Declining Baselines

Declining Baselines

Environmental activist Derrick Jensen writes:

This phenomenon is something we all encounter daily, even if some of us rarely notice it. It happens often enough to have a name: declining baselines. The phrase describes the process of becoming accustomed to and accepting as normal worsening conditions. Along with normalization can come a forgetting that things were not always this way. And this can lead to further acceptance and further normalization, which leads to further amnesia, and so on.

His example of this phenomenon is watching a pair of foxes poke around his forest cabin, as well as a raccoon, another visit from a fox and and a black bear, all in one evening.  He recalls being enchanted in the moment of witnessing this conglomeration of non human life thriving outside his door, and rightly so.  There is always room for celebration and enchantment when we see beautiful things like life thriving in nature.  And then the next day he remembered that he once read that people in his area, before the Europeans settled it, typically saw a grizzly bear every 15 minutes.

Declining baselines.  For many of us it is normal to encounter only birds and squirrels over the course of weeks or even months.  Regular interaction with wildlife, for multitudes of the population, is no longer normal.  Now the unusual thing is to see a wolf or a bear in the wild.

I grew up in a part of the world that sees hard, long, cold and windy winters.  It snows in November and doesn’t start to green up again until May.  But when I look back at the years my daughter, age three, has been alive, this is no longer the case.  We still get snow, and cold and wind, to be sure.  But we also regularly get 50 degrees in December and this year we are still waiting for a hard freeze, two weeks before Thanksgiving.

Declining baselines.  I often wonder what the weather patterns will be like when Eva is an adult.  Will she remember seasons as I do?  Or will her baseline be completely different?

And finally this week the world has witnessed once again an act of violence and terror that is hard to fathom for those who are on the other side of the ocean.   Life was lost, fear is rampant and the world seems further from peace than ever before.  I can’t help but see this too as a decline in what we see as normal.  In the last 20 years acts of unthinkable violence against myriad groups across the world have become, as much as I hate to type the words, common.  It will never be “normal” to inflict harm on another human being, but it has somehow become common.  Eva will never know a world where September 11 didn’t happen and she will probably always have to take her shoes off to fly on a commercial airplane.  She will never know a world where the word “terrorist” and “refugee” weren’t once a regular part of dinner conversations all over the world.

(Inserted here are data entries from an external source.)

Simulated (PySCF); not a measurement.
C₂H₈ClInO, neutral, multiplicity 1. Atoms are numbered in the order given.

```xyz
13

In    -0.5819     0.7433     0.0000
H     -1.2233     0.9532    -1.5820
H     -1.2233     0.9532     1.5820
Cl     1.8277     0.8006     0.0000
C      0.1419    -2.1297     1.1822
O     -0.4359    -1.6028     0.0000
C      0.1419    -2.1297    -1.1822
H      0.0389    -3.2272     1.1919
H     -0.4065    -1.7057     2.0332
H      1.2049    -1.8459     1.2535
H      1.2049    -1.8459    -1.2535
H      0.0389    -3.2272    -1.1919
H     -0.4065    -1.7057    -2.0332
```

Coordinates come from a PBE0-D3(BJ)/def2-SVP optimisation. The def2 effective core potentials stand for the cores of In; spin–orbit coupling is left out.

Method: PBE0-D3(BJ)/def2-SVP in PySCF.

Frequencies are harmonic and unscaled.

The world events that we hear about over all forms of media, and those events that even sometimes personally affect us, still seem unthinkable to me.  But I’ve noticed that I’m no longer surprised when they happen.

Declining baselines.

Jensen goes on to say, in his standard “no sugar coating it” way:

Do not go numb in the face of this data. Do not turn away. I want you to feel the pain. Keep it like a coal inside your coat, a coal that burns and burns. I want all of us to do this, because we should all want the pain of injustice to stop. We should want this pain to stop not because we get used to it and it just doesn’t bother us anymore, but because we stop the injustices and destruction that are causing the pain in the first place. I want us to feel how awful the destruction is, and then act from this feeling.

And I promise you two things. One: Feeling this pain won’t kill you. And two: Not feeling this pain, continuing to go numb and avoid it, will.

Omid Safi writes:

In the afternoon I took my children out for a long, slow walk in the woods. We took time to reflect on the trees, the light, the fallen leaves. In the midst of grief, there is still time to hold a friend’s hand, to hold a beloved in the heart, and go for a gentle stroll.

I don’t have the answers.[…] But I do know this: at the end of the day, love and unity will have the victory. If we are to get there, we have to remain fully human.

If we close our hearts to love, to each other, to nature… we have already lost. There is grief in the city of light, and in so many cities of light. But in the midst of the grief, in the late hour of Fall, a beauty lingers. Love shall have the victory at the end of days. Let us welcome light into our hearts, and be agents of healing.

I can only hope that by allowing our grief, our confusion, and our love for the earth and each other to be truly felt…I can only hope that can be enough for this sometimes very broken world to start to heal.

Baselines can be slippery.  We best hold onto the ones that remind us what being human is supposed to feel like.

 

 

  • ThePeaceful Listener

    “Let us welcome light into our hearts, and be agents of healing.” Yes! I think this is what your writing and Living Enough does. And also your work with WAWU. Maybe if we hold our love for the sacred within nature and creation and people, then it won’t be engulfed by these declining baselines. It will be preserved. And help to heal.